Showing posts with label TV advertising. Show all posts
Showing posts with label TV advertising. Show all posts

Thursday, March 12, 2009

Adam & Eve Beware: Another Apple in the Garden of Accountability

I saw an article in Ad Age today headline: Banks That Spend the Most on TV Ads Performed the Best. It referred to "A new report from financial-services research firm Aite Group, which examined ad-spending trends and return on advertising performance of 32 of the largest 50 U.S. retail banks from 2006 through 2008, found that top 25% highest-performing banks are those with TV-heavy buys.". The data was provided by TNS.

Great news for TV sales reps. Likewise for TV production companies. But a sucker's bet for bank marketing executives who would rip out that page of Ad Age and run into their CFO's office to defend a recommendation to spend more on TV.

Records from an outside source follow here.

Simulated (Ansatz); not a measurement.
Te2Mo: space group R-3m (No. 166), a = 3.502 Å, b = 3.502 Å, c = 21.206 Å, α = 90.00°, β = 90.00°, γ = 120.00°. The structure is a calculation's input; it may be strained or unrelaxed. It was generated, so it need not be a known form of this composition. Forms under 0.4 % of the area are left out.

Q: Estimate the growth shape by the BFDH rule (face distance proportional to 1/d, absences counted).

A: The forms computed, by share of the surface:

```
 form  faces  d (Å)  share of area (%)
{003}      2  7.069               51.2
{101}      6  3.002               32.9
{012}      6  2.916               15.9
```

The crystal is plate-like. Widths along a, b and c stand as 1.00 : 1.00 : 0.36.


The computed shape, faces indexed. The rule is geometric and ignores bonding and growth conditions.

First, this "study" didn't isolate the non-media marketing variables which may have affected the outcome. Little things like customer service quality, direct marketing spending programs, message effectiveness, word-of-mouth, etc. Bet they didn't count the number of toasters given away either.

Nor does it appear to have accounted for other characteristics of the banks themselves which may have driven performance higher. Price perhaps. Or interest rates charged/paid. Or branch location demographics. Or in-branch cross-sell incentives. Or other things which would never show up in syndicated spend data.

So what can a bank marketing executive take away from this study? Nothing. They just measured what was easy to measure and didn't answer ANY of the open questions surrounding the payback on marketing investments beyond a reasonable doubt. Worse, it is the apple and marketers are Eve. It beckons with faint promises to fulfill the desire to believe that it may offer "evidence" of the beneficial impact of marketing.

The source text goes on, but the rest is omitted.